In recent weeks, students across the State have been tackling WACE exams, and this week we published a whole timetable of approaching Year 7-11 Exams for our students. Yet for many, exams seem a necessary evil. They are time-consuming to study for, and to mark. And what are they testing? Are they really necessary? Aren’t there better alternatives? Critics often argue that exams promote a superficial understanding of topics, and that they fail to represent the kinds of things students will be asked to do “in the real world”.

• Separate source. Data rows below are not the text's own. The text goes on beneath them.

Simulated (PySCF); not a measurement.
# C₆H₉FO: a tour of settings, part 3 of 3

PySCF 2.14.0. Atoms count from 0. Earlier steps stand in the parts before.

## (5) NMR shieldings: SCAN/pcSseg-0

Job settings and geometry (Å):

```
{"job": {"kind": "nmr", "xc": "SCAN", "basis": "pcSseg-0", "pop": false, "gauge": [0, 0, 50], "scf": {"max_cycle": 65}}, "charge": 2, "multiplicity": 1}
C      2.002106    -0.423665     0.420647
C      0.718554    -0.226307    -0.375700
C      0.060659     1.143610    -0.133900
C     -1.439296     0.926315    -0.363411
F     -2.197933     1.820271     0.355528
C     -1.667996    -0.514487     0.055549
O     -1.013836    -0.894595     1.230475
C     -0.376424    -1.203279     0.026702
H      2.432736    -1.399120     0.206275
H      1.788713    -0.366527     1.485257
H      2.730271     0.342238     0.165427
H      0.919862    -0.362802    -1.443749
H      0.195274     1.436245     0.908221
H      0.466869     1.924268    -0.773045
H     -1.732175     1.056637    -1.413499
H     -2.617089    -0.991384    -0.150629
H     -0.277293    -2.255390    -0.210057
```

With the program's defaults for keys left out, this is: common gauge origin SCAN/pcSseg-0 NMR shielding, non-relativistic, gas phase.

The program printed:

So why has Rehoboth chosen to go down the exam path? It is because exams focus on breadth; they promote learning; they require students to revise their work; and they help to prepare students for the WACE exams at the end of Year 12.
Exams focus on breadth
Critics of exams often advocate “deep”, “rich”, and “authentic” assessment tasks (popular current educational jargon). These are typically project-based (inquiry) tasks that draw on students’ creativity and interest. These tasks develop several important higher-order thinking skills, such as analysis and decision-making, which are very valuable. However, they’re not alternatives to exams. They do different things. And this is exactly what we want: multiple, different tasks to maximise students’ opportunities to demonstrate what they know and can do. We also want assessments which target breadth of knowledge. Our future doctors need to know about the entire human body, for example.
Exams promote learning
There is evidence that both studying for and sitting exams deepens learning. Studying is like exercising. When one exercises, the muscles being used grow stronger. Likewise, the process of searching through one’s memory and retrieving the relevant information strengthens that memory pathway for future uses. Research shows us that learning is particularly strong when students self-test. Rather than passively reading and remembering by rote, we want our students to study by forming appropriate questions, searching memory for relevant responses, and knitting this information together into an appropriate answer.
Exams require revision
Rather than just discarding the information that students have learned (which is common in our convenient internet access world where we can instantly google whatever information we want), exams require them to take notes, revise, consolidate, and concentrate. Revision forces us to learn to work systematically back through information, make summaries, and practice performing under time-pressured situations. The skills which are learned range from time management through to memory techniques.
Preparation for Year 12
There is no doubt exams ARE stressful. It is ironic that this is part of the reason that we have adopted them starting from Year 7. We desire to give students the best preparation for the exams that many will face for university entry in Year 12. We want them to learn the skills of revision, working under time pressure, reading carefully and choosing questions wisely, planning and checking their answers and so on. If they are going to struggle, we don’t want this to occur because they get confused about the language, misunderstand a question, or because they run out of time. We want our students to be test and exam literate people, so that they can face this challenge with experience, not just when they get to Year 11 and 12. And whether we like it or not, the ATAR score for university entrance comes mostly from exams. This is usually about 65-70% for most subjects (50% comes from the external WACE exam, but 15-20% of the school’s 50% also comes from its Semester 1 and 2 exam marks). Therefore exams are a critical part of the ranking of students (the ATAR score) for future university courses.
Exams ARE a valuable part of the arsenal of assessment types that give the teacher feedback on student progress and understanding (if it is a good exam), and they teach a range of skills that are transferable in a range of different contexts. Exams are not the be all and end all. They should be part of an assessment program which aims to provide a balanced, fair evaluation of each student. This sort of program gives students multiple opportunities, in varying contexts, to demonstrate what they know and can do and enables teachers to be confident in the accuracy of their judgements.